Pakistani Prime Minister Shehbaz Sharif announced he will meet Iranian Supreme Leader Mojtaba Khamenei in Iran next week, according to Israeli media reports. The meeting comes amid intensifying regional diplomacy involving Iran, Pakistan, and the United States.
Tonight (Tuesday, 23 June), Pakistani Prime Minister Shehbaz Sharif specified that his planned meeting next week in Tehran will be with Iran's Supreme Leader Mojtaba Khamenei, according to a report carried by Israeli media and attributed to Sharif by Channel N12. This clarifies an earlier announcement earlier this evening (Tue 19:22 Jerusalem) in which Sharif said he would travel to Tehran to pay respects to the late Supreme Leader Ali Khamenei — Iran's former leader, whose funeral procession is set to begin July 4 — and expressed solidarity with Iran. In that initial statement, Sharif did not name a specific counterpart for the visit.
Earlier tonight (Tue 19:22 Jerusalem), the first dispatch of this thread reported that Sharif claimed he received a personal invitation from Mojtaba Khamenei — the first known instance of a foreign leader publicly stating an invitation from the new Supreme Leader. That claim, reported by analyst Yair Goldblatt, was made before Sharif's own on-record statement specifying the meeting. The desk has tracked this story across two published versions this evening, with source attribution moving from an analyst's report to a direct quotation attributed to Sharif by an Israeli news outlet.
As The Zioneer reported on June 13, U.S. President Donald Trump recently reposted a tweet by Sharif, signaling intensifying U.S. engagement with Pakistan amid negotiations linked to Iran's nuclear program and regional posture. Broader regional diplomacy involving Iran, Pakistan, and the United States has accelerated in recent days, with reports of a Qatari delegation heading to Islamabad and Israeli concerns over being sidelined from an emerging deal (The Zioneer, June 14).
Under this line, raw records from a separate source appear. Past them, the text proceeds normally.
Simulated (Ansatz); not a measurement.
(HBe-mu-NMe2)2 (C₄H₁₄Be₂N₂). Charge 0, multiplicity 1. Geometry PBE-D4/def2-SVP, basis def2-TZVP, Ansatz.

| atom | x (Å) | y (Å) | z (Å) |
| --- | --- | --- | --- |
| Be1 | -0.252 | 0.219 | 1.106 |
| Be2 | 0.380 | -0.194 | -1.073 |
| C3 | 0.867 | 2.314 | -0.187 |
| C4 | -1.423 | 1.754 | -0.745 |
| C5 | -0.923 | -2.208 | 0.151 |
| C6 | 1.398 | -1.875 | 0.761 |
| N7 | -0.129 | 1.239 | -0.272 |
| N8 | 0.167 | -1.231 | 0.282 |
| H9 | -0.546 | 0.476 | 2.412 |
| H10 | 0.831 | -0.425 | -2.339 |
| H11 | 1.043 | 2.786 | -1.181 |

No official statement has been issued by either the Pakistani government or Iranian authorities confirming the meeting's agenda, scope, or the status of Khamenei's injury, which Trump recently described as severe (The Zioneer, June 19). The claim of a personal invitation from Khamenei remains based on a single analyst's report and has not been independently corroborated or denied by Tehran.